Grantham Scholar

Theresa Nelson

A missing ingredient in our understanding of human influence on global environmental change is the quantitative measure of the energy interactions of societies operating under varied technological and geographical conditions.

This project seeks to employ the archaeological and historical data for the comparative investigation of energy use in different societies. The project lies at the interfaces between physics, archaeology and ecology and it will be addressed by developing models to calculate entropy generation rates within the case study systems. Entropy generation (as opposed to energy use) allows the “quality” or “usefulness” of different energy resources to be measured. We will explore how we might calculate entropy generation in a series of sub-systems coupled with the environment with the aim of learning about the conditions of social change. A critical aspect of the study should be the development of methods and models that provide baseline data for both the critical analysis of existing studies and to inform current and emerging policy decisions about the future of our planet.
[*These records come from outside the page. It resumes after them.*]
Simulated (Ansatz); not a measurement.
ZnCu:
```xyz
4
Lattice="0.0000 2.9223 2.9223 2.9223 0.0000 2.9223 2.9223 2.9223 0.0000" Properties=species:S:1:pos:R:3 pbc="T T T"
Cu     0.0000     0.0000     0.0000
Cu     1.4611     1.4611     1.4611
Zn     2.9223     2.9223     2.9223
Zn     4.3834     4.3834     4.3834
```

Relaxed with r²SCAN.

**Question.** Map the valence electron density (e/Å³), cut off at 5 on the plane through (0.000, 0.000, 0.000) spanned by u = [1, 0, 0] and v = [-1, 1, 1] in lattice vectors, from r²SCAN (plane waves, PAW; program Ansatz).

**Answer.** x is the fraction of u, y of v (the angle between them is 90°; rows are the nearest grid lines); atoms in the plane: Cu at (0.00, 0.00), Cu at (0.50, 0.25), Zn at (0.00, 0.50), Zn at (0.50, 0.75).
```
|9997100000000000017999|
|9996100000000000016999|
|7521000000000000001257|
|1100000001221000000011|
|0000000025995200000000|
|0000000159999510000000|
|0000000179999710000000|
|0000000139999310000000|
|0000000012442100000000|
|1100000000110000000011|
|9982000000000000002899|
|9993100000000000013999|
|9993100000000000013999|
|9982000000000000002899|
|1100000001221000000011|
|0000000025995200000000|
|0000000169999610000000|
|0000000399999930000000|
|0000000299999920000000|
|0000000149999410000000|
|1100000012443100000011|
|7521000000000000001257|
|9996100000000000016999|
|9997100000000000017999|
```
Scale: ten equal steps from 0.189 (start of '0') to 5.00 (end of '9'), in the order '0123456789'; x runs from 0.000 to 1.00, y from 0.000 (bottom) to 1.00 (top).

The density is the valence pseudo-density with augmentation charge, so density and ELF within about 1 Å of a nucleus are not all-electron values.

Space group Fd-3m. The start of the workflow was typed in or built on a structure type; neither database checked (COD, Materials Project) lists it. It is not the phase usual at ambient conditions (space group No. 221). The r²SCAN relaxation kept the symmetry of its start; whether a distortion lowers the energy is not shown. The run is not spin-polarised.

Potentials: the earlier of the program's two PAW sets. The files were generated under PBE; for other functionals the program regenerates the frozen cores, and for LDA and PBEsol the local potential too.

Over time, human communities have existed in a variety of social configurations ranging from localised hunter-gatherer communities to extensive imperial hierarchies and more recently as interconnected nation states. Accompanying the transitional development of human societies is the fundamental and significant reorganisation of how communities access, exploit and dissipate energy. Although energy allows human communities to sustain themselves under a myriad of cultural conditions, few studies have sought to understand social transformation in terms of the development of energy systems.

It is proposed to investigate not only details of a range of human ecologies in terms of settlement, but also in terms of wider environmental and social relations such as settlement catchment area, the proximity of key resources i.e. water, food, ores and minerals, etc..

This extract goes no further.